The transformable woven research was done in collaboration with TAIT Towers + Atelier One.Transformable structures often require expensive and complex electromechanical systems to create movement. This research explores an alternative approach utilizing transformable woven structures that can smoothly transform with lightweight and soft and materials/mechanisms. A series of prototypes were built at 10cm, 1.5m, 3m, 6m and 20m demonstrating articulating woven structures for various applications.
Transformable Meeting Spaces are aimed at reimagining interior office or building environments. There are two predominant approaches to office design - open spaces versus fixed offices. Both design strategies have significant challenges. Open office plans have been shown to decrease productivity due to noise and privacy challenges yet they provide flexibility and collaborative opportunities. Fixed offices offer privacy and quite environments but restrict the type of working spaces available and occupy more square footage.

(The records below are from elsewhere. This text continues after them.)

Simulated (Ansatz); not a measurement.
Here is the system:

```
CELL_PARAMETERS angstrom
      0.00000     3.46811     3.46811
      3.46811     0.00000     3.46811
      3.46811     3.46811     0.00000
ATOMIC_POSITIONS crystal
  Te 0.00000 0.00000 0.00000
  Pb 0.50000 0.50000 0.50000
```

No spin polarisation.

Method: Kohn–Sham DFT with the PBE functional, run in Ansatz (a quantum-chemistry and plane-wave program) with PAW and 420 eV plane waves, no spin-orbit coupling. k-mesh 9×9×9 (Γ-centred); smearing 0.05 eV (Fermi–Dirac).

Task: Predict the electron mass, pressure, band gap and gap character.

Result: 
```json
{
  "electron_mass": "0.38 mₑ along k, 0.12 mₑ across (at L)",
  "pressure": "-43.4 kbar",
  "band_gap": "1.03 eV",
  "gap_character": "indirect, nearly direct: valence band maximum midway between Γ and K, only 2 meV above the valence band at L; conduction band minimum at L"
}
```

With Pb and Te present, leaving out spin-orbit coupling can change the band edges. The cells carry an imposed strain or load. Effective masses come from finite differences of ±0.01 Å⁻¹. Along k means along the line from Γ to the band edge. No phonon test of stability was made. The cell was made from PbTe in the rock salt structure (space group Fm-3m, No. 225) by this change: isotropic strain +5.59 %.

This research proposes an alternative whereby structures can easily transform between private phone booths, lounge spaces or other quiet meeting spaces into open flexible areas. By utilizing woven and transformable materials these meeting spaces can expand and contract to create a meeting room for 6-8 people or morph into the ceiling leaving a clear and open area below.
Designed as a small-scale intervention for reconfiguring open office plans—which “have been shown to decrease productivity due to noise and privacy challenges”—the pods require no electromechanical systems to function, but rather employ a flexible skeleton and counterweight to change shape. This skeleton is composed of 36 fiberglass rods, which are woven together into a sort of textile or cylindrical braid. Thus, the structure behaves “like a Chinese finger trap: The circumference of the pod shrinks when it’s pulled, and expends when relaxed.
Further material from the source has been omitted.